I was reading Ryan Tomayko's recent article about the success of Ruby on Rails, and he raises a couple of excellent questions about package and module layout and design that have been bothering me lately:
This may sound silly but I waste a ton of time trying to organize my project's source files.
- How should database scripts, templates, other web resources, scripts, documentation, etc. be organized?
- How should my packages be laid out? Do I create separate sub-packages for model, view, and controller? How about just separate modules? Or should I organize by object, keeping the model, view, and controller implementations in a single module? I've tried all of these approaches and found that each has pros and cons but that consistency is always king.
Another aspect of Rails that I appreciated is that it seems to promote—and possibly even require—a strict organizational structure of source files. This structure can be generated for you by helper scripts.
This is the kind of stuff I think is underrated. It significantly lowers the barrier to entry for new programmers to get moving with the framework and lowers the amount of time it takes for experienced programmers to create new projects.
Not silly at all, actually. I spent a lot of time doing this too. It's trickier than it may seem, and getting it right can greatly ease the barriers to entry for would-be developers and extenders of one's work. For many people, including myself, this is still somewhat of an afterthought, nowhere near the typical "design" tasks on the priority list.
I don't think much about package layout up-front. I'll typically start with a single main package, with subpackages organized by functional category ('protocols', 'scripts', 'utilities', core', etc). Eventually, it becomes apparent that one or more of these packages are unnecessary, and they'll get moved back to the top level. As the API approaches completion, typically new packages get created that weren't envisioned at the beginning. Finally, a top-level facade module or two that offer convenience APIs and define the main API of the package.
I've also noticed a few other distinct package layout patterns in popular Python software:
The Single Python File
RSS.py and SOAP.py come to mind here. These modules are usually protocol implementations with few dependencies, and are well-suited for this format.

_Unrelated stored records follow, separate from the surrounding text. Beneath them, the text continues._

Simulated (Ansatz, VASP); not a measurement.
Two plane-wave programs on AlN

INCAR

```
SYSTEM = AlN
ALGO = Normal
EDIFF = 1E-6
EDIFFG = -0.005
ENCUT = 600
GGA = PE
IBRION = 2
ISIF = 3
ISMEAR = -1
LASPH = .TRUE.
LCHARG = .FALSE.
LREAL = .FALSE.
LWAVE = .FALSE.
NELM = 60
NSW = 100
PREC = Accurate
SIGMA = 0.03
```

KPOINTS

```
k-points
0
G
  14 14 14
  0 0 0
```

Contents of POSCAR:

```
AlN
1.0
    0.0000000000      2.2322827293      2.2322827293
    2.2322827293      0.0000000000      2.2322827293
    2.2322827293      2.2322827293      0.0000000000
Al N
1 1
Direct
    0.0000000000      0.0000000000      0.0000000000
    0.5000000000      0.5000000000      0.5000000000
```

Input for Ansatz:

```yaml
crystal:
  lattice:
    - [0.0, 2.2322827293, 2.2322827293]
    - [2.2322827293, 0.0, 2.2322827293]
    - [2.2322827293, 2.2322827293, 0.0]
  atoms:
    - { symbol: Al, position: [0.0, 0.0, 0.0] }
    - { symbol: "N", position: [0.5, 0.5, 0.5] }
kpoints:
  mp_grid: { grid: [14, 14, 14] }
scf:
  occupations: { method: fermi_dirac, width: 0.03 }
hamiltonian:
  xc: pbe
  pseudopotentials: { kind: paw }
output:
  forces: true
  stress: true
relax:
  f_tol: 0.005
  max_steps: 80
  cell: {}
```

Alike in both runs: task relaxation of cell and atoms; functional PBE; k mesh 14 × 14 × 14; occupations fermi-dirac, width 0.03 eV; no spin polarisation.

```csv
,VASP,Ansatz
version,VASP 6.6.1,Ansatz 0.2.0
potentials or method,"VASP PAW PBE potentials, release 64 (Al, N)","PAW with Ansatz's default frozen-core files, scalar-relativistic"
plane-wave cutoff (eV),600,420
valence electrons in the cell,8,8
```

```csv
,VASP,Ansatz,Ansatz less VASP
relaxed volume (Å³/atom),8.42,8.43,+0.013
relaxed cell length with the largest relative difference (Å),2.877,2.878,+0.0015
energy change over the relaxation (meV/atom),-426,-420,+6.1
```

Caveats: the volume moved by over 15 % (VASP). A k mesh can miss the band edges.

Psychologically, adding one of these to a project doesn't feel as 'heavyweight' a dependency as adding a distutils-based tarball does - which is not really true - but it's one of the peculiarities of a module's marriage to the filesystem. I was never really comfortable with the Smalltalk approach, where the code I'm extending is a monolithic image, that includes the IDE and all manner of other cruft. When I'm working with someone elses code, a part of me wants to know what file a given class is in.
The Messy Flat Namespace
These are common. The Python standard library is one, but an excusable one given the nature of it's evolution. Small teams and single developers are more able to design and maintain a sensible module hierarchy, yet the MFN layout is common among packages that should know better (including many of my earlier efforts).
Script Package
Twisted and PEAK use this one, where the logic of command-line scripts is kept in modules in a 'scripts' package, instantiated by a single frontend script (`twistd` and `peak`, respectively).
The script module invoked is usually responsible for returning an object that conforms to a some sort of 'Command' or 'Application' interface.
Facade Module
__init__.py is one of these - an abstraction point for the functionality of the modules in a package. Frameworks like PEAK and Zope have extended package conventions, usually including an 'api' and 'interfaces' module.
Advanced versions of the Facade module, as seen in PEAK, support funky things like lazy loading and module inheritance.
These patterns address module layout, but none address what to do with the other project files, static templates, images, and data that should probably live 'closer' to the code than /usr/share or /var/whatever. It would be nice to have a distutils binary format that does something like py2app and py2exe do - put everything in a single executable for deployment. There are many cases where one doesn't want to tell a customer to install Python, or where one doesn't trust a customer not to bollocks his copy of Python. And again, the Single File is nice.
Finally, I'll agree with Ryan that this stuff is indeed underrated. One major difference between my personal projects and work projects is the amount of time spent on ease-of-use bells and whistles like stub code generation in the latter. |